The left’s fiery obsession with removing Ten Commandments monuments from public property throughout the United States may seem odd and irrational but actually reflects the deepest values of contemporary liberalism.
In the last five years alone, the tireless fanatics at the ACLU have invested tens of millions of dollars and countless hours of legal time in lawsuits to yank the Commandments from long-standing displays in Ohio, Kentucky, Tennessee, Alabama, Montana, Georgia, Iowa, Washington State, Nebraska, Texas, Pennsylvania and Florida. In one of the most recent battles, they delayed their litigation in Dixie County, Florida, because they couldn’t find a single local resident to lend a name as plaintiff in a drive to dislocate the tablets from the local court house.
Even for militant separationists like the ACLU, this ferocious hostility to innocuous and generally uncontroversial monuments looks excessive, even self-destructive. The overwhelming majority of Americans instinctively accept the Commandments as a timeless, cherished summary of universal moral precepts. A closer look at the specifics of the Decalogue, however, suggests that it makes good sense for leftists to hate The Big Ten: each one of the commandments contradicts a different pillar of trendy liberal thinking.
For the purposes of this discussion of these conflicts, I’ll cite translations from the original Hebrew in the excellent Stone Edition of the Biblical text (Exodus 20; 2-14), and I’ll use the traditional numbering favored by Jews and Protestants. (Catholics group Commandments 1 and 2 together, and make two separate Commandments--9 and 10-- out of the prohibition on “coveting” that Protestants and Jews identify solely as number 10.)
First Commandment: I am the Lord Your God, Who has taken you out of the Land of Egypt, from the house of slavery…..

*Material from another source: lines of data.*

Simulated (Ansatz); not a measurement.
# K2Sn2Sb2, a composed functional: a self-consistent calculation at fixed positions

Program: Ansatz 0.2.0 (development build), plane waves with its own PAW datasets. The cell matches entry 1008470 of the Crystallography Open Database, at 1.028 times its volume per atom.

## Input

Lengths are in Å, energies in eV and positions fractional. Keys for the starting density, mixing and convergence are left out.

This one makes liberals obviously and instantly uncomfortable. According to political correctness, it’s rude and insensitive to proclaim God’s existence in public—and especially not in public schools! Faith is supposed to remain a private matter, an individual habit or quiet commitment, leaving plenty of room for doubt and uncertainty. Secularists therefore resent the notion of an open, out-of-the-closet Deity who shows off in such a noisy, flashy way, staging the Exodus from Egypt with all its plagues and sea-splitting, then announcing himself in a voice from the mountaintop heard by hundreds of thousands of people. For those who worry about too much religion in the “public square,” it doesn’t get much more public or communal or unequivocal than this opening proclamation.